Most phishing and data grabbing attacks have a major problem: they cannot use the domain of the official service, but need to use another one.
Some use similar looking domains, or very long domain names that start right but are only sub-domains and end with an unrelated domain name.
The latest phishing scam that Symantec noticed recently takes the idea to a whole new level. Instead of hosting the fake website on a different domain, the attackers use Google's own Drive and Docs service to host the files.
The effect? When you check the url, you see that it is using https and that it is a google.com domain. So, everything is alright then, right?
The scam begins like many other scams. You get an email with a link. This link points to a google.com address, and when you follow it, you are asked to sign in.
The problem here is that this is not an official Google sign-in link, even though it is hosted on a Google domain and using a Google SSL certificate.
How the spammers do it? They have created a folder on Google Drive, made that folder public, uploaded a file to it, and use the preview feature of Google Drive to get a publicly accessible address that they use in their phishing attempts.

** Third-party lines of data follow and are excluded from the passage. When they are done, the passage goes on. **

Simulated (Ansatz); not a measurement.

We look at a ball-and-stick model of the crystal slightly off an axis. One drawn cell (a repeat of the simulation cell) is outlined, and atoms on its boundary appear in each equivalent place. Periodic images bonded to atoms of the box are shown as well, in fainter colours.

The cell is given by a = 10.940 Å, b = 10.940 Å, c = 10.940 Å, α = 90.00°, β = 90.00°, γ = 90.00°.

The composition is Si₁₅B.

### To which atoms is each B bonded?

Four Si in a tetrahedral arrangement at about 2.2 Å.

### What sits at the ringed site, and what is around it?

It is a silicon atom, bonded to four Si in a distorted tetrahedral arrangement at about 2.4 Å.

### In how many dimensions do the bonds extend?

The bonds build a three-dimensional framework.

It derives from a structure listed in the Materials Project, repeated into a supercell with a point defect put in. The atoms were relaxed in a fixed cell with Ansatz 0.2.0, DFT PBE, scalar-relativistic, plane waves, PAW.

So, the sign-in form is fake, even though it looks real, is on google.com, and uses SSL.
If you sign-in here, your authentication credentials are transferred to a PHP script on a compromised web server. You are redirected to a Google document afterwards, which means that you may not even realize what just happened -- that you gave away your Google account to a third-party.
There are a couple of indicators that may warn you that something is not alright. First of all, the link you are taken to is not a Google Sign-in link which -- as far as I know -- always begins with accounts.google.com no matter which service you are accessing from the company.
If you do not see accounts.google.com, chance is that you are not on an official sign-in page.
Second, and this is more a behavioral suggestion: never click on links directly in emails, especially not if you do not know the sender of that email. Instead, visit the website of the service directly by loading the page manually in your web browser of choice, signing-in there, and checking out whatever someone added to the email.
And even if you click on the email link, warning flags should go up when you are asked to sign-in if you are already signed in to your account.
Google seems to have fixed the issue according to Gizmodo information. Fixed in this case means that Google has removed the fake pages but has not yet released a fix that protects future abuse. The team appears to be working on that though.
Google suggests that you reset your password if you think that you may have given out your account information accidentally.
Phishing attacks get more sophisticated all the time, but this is a whole new level. If you can host your fake login pages on domains owned by the company that you want to steal user credentials from, then it is taking phishing to a whole new level.